Background
I grew up in southern New Hampshire, an avid video game and sports enjoyer. My parents gave me every opportunity to try different sports, and I played soccer, hockey, lacrosse, and baseball. After not making my middle school soccer team, I joined the cross country team instead — mostly to stay active and spend time with friends. I came in third overall in my first race, and that was enough to hook me on competitive running.
I went to Pinkerton Academy, a large New Hampshire high school with around 3,000 students. The cross country team was highly competitive, with high expectations set by the coaches and captains to live up to the program’s history. I thrived in that environment — the bar for what was acceptable at practice, at a race, and in the classroom was set high, and the team felt like family. Being part of that program for four years exposed me to a range of leadership styles and taught me how differently they landed on different people.

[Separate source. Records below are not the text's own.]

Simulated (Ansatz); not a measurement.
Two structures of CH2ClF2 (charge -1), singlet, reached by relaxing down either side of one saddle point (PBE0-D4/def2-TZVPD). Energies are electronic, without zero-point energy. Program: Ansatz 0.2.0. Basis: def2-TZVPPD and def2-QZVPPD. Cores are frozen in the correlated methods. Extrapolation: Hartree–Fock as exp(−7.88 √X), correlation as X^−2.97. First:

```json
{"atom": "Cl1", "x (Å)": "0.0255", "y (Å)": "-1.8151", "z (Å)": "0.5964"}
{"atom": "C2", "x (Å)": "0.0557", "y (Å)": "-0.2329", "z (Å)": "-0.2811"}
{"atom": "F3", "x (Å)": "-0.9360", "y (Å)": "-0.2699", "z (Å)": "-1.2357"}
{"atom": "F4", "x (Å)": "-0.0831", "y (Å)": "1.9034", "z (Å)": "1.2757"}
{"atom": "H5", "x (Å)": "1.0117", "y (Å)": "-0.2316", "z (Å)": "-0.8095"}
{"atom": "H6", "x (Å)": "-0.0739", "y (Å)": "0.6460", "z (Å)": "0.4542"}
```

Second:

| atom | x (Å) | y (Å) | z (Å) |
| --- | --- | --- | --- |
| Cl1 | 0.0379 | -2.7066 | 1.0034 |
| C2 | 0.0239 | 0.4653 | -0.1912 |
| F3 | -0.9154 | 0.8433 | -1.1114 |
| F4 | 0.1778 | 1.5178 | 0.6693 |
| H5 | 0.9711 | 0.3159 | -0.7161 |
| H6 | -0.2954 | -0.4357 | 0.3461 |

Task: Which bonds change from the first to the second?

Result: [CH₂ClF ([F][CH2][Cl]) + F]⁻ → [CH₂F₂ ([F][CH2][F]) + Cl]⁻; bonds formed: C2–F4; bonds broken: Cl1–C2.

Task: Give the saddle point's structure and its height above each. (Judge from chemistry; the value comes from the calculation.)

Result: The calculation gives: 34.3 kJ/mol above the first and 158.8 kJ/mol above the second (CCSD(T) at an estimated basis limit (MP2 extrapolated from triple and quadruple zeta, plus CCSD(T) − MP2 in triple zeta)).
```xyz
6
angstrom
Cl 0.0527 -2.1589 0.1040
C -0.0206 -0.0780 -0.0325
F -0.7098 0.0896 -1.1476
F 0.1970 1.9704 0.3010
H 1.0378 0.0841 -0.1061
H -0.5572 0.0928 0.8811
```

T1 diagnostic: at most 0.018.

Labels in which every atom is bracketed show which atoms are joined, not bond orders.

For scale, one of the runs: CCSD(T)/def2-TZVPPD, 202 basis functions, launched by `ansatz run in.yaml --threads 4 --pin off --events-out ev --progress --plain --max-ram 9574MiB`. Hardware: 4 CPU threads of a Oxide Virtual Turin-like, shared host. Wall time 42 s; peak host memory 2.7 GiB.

In the classroom, math was the subject I understood best, and — like a lot of kids — I wanted to build video games. I’d never coded before, but in my sophomore year I took a Visual Basic class and liked it immediately: the problem solving, the near-instant feedback on whether something was right or wrong, and how creative the range of solutions to any one problem could be. My teacher offered extra credit for building and demoing games, and I spent hours on the couch with my parents writing Hangman and then Minesweeper. Watching the game come together and overcoming all the bugs I had to work through was what convinced me this was the career I wanted — not just because I liked games, but because I loved the process.